Though they may have left their textbooks behind when school ended, kids at Harlem RBI, a youth development program in East Harlem, New York, have no plans to leave behind what they have learned over the past nine months.
During the summer months, Harlem RBI combines an intensive reading and literacy program with baseball and softball. Kids are in teams both in the classroom and on the field. They are learning teamwork and academic skills, and they are scoring runs by reading books and engaging in intensive literacy instruction.
This is just one example of ways that communities across the country are trying to combat a phenomenon called "summer learning loss." This loss of learning over the summer can mean an academic setback for some children that will take weeks, and in some cases months, to remedy in the fall.
"One hundred years of research confirms that all young people are at risk of losing ground academically over the summer months," says Ron Fairchild, Executive Director of the Center for Summer Learning at Johns Hopkins University in Maryland.
According to Dr. Harris Cooper, Professor of Psychology at Duke University and the director of the program in education, test scores were, on average, at least one month lower when students returned to school in the fall than when they left in the spring.

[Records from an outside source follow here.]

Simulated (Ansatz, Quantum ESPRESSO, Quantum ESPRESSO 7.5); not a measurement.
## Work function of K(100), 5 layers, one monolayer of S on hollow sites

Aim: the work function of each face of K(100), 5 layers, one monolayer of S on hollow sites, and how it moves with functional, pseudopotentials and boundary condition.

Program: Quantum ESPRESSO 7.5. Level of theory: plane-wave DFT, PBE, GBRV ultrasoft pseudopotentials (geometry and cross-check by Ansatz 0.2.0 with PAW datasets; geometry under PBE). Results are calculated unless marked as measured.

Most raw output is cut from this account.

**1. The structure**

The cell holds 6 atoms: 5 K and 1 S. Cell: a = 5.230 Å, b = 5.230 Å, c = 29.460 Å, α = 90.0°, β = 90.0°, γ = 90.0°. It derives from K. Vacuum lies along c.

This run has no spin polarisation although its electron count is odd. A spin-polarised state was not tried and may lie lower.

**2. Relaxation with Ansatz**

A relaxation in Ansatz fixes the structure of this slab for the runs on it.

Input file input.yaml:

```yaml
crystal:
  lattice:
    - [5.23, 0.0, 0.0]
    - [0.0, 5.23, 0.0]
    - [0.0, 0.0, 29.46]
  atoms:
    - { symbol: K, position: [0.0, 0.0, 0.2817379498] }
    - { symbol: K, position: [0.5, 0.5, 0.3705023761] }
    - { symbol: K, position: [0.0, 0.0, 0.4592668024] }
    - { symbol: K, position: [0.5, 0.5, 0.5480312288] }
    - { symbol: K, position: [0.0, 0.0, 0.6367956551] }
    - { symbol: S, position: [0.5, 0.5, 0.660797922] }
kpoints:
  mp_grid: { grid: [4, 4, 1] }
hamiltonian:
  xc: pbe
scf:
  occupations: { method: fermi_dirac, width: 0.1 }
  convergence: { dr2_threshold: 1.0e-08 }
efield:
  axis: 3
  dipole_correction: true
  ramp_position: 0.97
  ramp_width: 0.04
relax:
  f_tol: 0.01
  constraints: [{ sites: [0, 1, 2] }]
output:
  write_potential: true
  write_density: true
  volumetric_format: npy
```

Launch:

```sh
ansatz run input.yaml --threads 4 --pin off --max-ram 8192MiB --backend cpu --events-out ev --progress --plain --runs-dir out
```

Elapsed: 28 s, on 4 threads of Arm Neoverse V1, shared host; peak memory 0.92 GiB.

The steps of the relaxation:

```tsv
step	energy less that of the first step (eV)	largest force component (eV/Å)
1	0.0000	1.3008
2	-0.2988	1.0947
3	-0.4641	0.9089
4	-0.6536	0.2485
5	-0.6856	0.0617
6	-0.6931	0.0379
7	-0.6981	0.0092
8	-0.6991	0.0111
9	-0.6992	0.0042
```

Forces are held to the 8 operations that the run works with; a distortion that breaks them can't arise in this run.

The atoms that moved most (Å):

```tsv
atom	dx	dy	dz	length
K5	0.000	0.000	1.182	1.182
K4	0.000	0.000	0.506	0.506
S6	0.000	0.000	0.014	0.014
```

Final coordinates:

In other words, students who may have finished third grade at a 3.9 level (3rd grade, ninth month), returned to school in the fall, on average, at a 3.8 level.
"The areas that kids most forget are the things that they learn through repetition and practice, such as spelling words and math computation," says Cooper.
Research points to the fact that all young people are at risk of losing more than two months in math computation skills, regardless of where they are in the socioeconomic spectrum.
However, when it comes to reading skills, lower income students are more negatively affected during the summer.
According to Fairchild, "While middle and upper income students typically do not lose reading skills, and in some cases may experience a slight gain in reading performance over the summer, lower income kids typically experience a setback of over two months."
Though there have been few studies to show the cumulative effect of those learning losses during elementary school, experts fear that without quality summer programming, a growth in the achievement gap between lower and upper income students will accelerate significantly.
"By the time that kids reach fifth grade," says Fairchild, "on average, low income kids are close to two years behind their higher income peers in reading performance as a result of their experiencing summer learning loss."
And with teachers spending between two and six weeks at the beginning of each school year re-teaching material that students have forgotten over the summer, the ramifications of summer learning loss might affect all students.
Why the learning loss?
One of the reasons for the losses in reading and math skills over the summer may have to do with how embedded the practice of these skills are in the child's environment.
"Parents who know the importance of reading will make sure that their kids read over the summer -- and it is not unusual for kids to find things to read," says Cooper. "Math is less naturally embedded in children's environment, so they are more likely to forget math skills over the summer."
While such learning losses have caused some to question the fragility of the information that students are learning throughout the school year, Fairchild offers a different explanation for the learning loss.
"If professional athletes or musicians took a three-month break from any type of training or practice, you would expect them to come back to their sport or to their orchestra experiencing a lag in their performance, and it would take a while to get back into performance shape."
And while many parents lament the loss of the lazy days of summer, experts emphasize that learning doesn't stop just because the school year ends.
"Forgetting things is something that all humans do," Cooper says. "Kids have active minds and they are learning all the time. So it doesn't make much sense to ignore what they are being exposed to for three months of the year."
Summer learning can be fun
Does the threat of losing ground over the summer mean the end of summertime fun?
Not according to experts in the field of summer learning loss. "High quality summer programs can close achievement gaps and make sure that kids can go back to schools in the fall ready to learn," explains Fairchild.
For students who have an academic weakness, summer can be a perfect time to address it. But as school districts across the country reinvent the concept of summer school, more and more children are attending summer enrichment programs that combine a real focus on academics with a fun-filled recreational experience.
Building Educated Leaders for Life (BELL) is a nonprofit group that runs full-day academic enrichment programs targeted at low income populations and communities where kids are most at risk for experiencing summer learning loss. The organization provides kids academic instruction, educational, cultural, artistic and recreational activities, guest speakers, community service and field trips.
In addition to enrolling children in organized summer programs, parents can also turn to at-home materials such as the Summer Bridge Activities workbook series, created by Michele Van Leeuwen, a mother of three.
The workbooks provide daily activities in reading, writing, arithmetic and language arts, and they offer parents suggestions for how to motivate their children to engage in the academic exercises. Van Leeuwen recommends that parents use the summer to gauge their children's strengths and weaknesses.
"Many times as parents, we don't know where our children's challenges are. By going through the Summer Bridge Activities, parents can identify what their children know and don't know."